The United States Supreme Court has not considered the issue since 1977, until this term. Wednesday, the high court handed down its decision in the parking lot identification case, ruling that the identification was not a problem. The court declined to modify how eyewitness identifications should be dealt with in court.
Police had responded to the parking lot after receiving a tip about a suspicious man. They say they found a man in the parking lot who was carrying two amplifiers. The man said he found them, but police detained him anyway and placed him in handcuffs. A resident of the apartment building came out and told police that his car may have been broken into. He told police that his neighbor saw the break in.
Police spoke to the neighbor in her apartment. They asked her for a description, which was sketchy at best. That's when she looked out the window and identified the man in handcuffs, reportedly without solicitation from the police.

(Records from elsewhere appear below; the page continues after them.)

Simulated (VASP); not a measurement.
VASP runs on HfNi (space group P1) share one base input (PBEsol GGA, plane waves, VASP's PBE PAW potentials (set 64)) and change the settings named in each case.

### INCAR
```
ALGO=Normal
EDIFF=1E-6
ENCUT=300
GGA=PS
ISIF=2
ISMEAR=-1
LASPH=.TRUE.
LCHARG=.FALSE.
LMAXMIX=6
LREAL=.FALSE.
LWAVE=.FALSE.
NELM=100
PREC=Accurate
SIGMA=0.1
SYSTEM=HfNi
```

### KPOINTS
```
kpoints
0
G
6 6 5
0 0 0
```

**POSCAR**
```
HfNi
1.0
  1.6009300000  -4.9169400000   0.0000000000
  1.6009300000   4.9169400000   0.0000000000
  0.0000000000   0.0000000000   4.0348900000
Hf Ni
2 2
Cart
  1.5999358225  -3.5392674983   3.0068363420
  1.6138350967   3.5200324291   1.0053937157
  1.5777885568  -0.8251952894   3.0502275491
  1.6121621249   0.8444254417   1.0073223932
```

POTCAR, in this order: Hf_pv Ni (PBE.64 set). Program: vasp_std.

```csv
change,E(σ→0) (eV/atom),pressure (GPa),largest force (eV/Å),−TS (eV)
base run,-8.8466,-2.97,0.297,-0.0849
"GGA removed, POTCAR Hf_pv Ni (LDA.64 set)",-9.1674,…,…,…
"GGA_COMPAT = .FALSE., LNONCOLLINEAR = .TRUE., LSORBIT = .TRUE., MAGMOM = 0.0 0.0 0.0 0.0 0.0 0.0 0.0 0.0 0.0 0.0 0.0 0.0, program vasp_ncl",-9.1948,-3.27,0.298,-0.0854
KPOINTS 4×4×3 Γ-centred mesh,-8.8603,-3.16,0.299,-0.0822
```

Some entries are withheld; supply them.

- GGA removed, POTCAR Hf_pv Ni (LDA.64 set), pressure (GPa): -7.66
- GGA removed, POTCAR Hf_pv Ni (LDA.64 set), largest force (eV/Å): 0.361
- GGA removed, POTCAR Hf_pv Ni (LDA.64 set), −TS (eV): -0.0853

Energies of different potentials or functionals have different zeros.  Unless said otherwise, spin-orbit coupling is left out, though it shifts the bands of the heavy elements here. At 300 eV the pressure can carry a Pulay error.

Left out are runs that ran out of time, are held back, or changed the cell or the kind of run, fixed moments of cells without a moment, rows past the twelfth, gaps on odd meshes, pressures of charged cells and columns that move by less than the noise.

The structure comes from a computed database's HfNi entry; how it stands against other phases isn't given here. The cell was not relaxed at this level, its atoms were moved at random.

The high court ruled that the police did not do anything wrong, and therefore the identification did not violate the defendant's due process rights. The court says the handcuffed identification was not unduly suggestive. Justice Ruth Bader Ginsburg writes in the majority opinion, "Safeguards built into our adversary system [of justice] can serve to inhibit juries from placing undue weight on eyewitness and other testimony of questionable reliability... Absent improper police conduct, these safeguards, we hold, keep the introduction of eyewitness identification evidence within constitutional bounds."